On 31 July, the northern grid collapsed, and on 1 August, in a wider blackout, the northern and eastern ones also went down, leaving nearly 620 million people without electricity.

A committee headed by A.S. Bakshi, chairman of the Central Electricity Authority (CEA), said instability in the northern grid, combined with other issues such as 20 transmission lines being under a planned shutdown during the monsoon season led to the blackout.

The committee’s report on the recent blackouts was submitted to the power ministry recently.

Rising demand for power in most states, driven partly by a poor monsoon, further destabilized India’s overloaded electricity transmission grid. States that received inadequate rain, including Uttar Pradesh, Punjab and Haryana, drew more than their due from the national electricity network as farmers switched on irrigation pumps to enable sowing of the summer crop. Nearly 60% of arable land in India is rain-fed, and most of it depends on the June-September south-west monsoon.

“The cause of the failure can’t be exactly pinpointed. It was caused due to multiple issues. Many of the transmission links in the northern region were out due to maintenance work and annual planned shutdown as it happens during the monsoon season," said a power ministry official aware of the report’s finding, requesting anonymity.

The three northern states drew more power and western states drew less at a time when one of the two paths of the Agra-Bina-Gwalior transmission link was down as scheduled, leading to the collapse of the critical link, the report said. The findings, which are to be presented in the Lok Sabha in response to a calling-attention motion, also said the under frequency relays (UFRs) didn’t work as “their settings were not done at proper values". UFRs disconnect power supply if the frequency falls below a set range.

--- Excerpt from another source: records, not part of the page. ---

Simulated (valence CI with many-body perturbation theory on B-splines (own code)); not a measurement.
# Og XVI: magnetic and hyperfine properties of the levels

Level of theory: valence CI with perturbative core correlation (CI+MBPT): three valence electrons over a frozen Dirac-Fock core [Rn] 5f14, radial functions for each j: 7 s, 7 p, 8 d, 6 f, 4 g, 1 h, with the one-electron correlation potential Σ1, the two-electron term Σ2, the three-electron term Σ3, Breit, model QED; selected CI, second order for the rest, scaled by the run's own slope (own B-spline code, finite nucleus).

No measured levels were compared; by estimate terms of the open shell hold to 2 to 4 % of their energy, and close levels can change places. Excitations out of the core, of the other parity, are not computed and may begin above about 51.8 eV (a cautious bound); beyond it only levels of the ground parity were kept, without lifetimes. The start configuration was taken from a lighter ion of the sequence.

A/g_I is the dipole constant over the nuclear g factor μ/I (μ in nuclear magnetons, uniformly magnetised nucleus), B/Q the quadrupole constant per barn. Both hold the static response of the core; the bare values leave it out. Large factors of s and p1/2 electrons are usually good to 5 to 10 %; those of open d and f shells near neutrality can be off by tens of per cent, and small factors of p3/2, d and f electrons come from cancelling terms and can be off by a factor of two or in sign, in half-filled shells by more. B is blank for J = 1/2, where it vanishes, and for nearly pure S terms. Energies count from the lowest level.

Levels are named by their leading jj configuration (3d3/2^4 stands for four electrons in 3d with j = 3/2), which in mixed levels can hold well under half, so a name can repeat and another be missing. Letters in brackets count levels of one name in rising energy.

“The fault is with the states as the UFRs are with the electricity distribution companies. It is the responsibility of the regional load despatch centres (RLDCs) to verify the settings at frequent intervals. On the second day, all of the above happened with no commiserate load reduction," the ministry official said. “Technically, there is no other reason for the grid collapse. Ultimately it all boils down to grid discipline, which was not followed by Uttar Pradesh, Punjab and Haryana."

RLDCs fall under the purview of state-owned Power Grid Corp. of India Ltd (PGCIL) and are responsible for maintaining grid discipline and supervising optimum scheduling and delivery of electricity in their regions. The country has 33 state load despatch centres, five RLDCs, and a national load despatch centre.

A grid collapse is the worst that can happen at any transmission utility; if it happens, states that draw power from that particular network go without power. India has five regional grids—northern, southern, eastern, north-eastern and western. All except the southern one are connected.

The report has suggested new planning criteria and fresh transmission capacity besides recommending that UFR settings be checked more frequently. It has also asked for special protection schemes and defence mechanisms such as islanding. This would isolate the fallout of a grid disturbance on the national power grid, restricting it to a particular region, or allow a particular region or essential service to isolate itself if there is a grid failure.

The committee comprised Balwinder Singh, former special director, Central Bureau of Investigation; S.C. Srivastava of the Indian Institute of Technology, Kanpur; A. Velayutham, member, Maharashtra Electricity Regulatory Commission; PGCIL chairman and managing director R.N. Nayak; Posoco chief executive officer S.K. Soonee; and K.K. Agrawal, member, CEA. It also recommended scrapping the unscheduled interchange (UI) mechanism.

Posoco handles PGCIL’s power management functions.

While there is a penalty for drawing more than allotted the share of power from the transmission grid, which are known as UI charges, states prefer to pay this because it’s cheaper to do so than to buy power in the spot market.

“This mechanism is prompting the people to misuse it. CEA will be devising a new methodology to change the mechanism. There is a need for more penalty and the idea is to change the philosophy," said the official quoted above.

Another power ministry official said the new mechanism is in the planning process. He too declined to be named.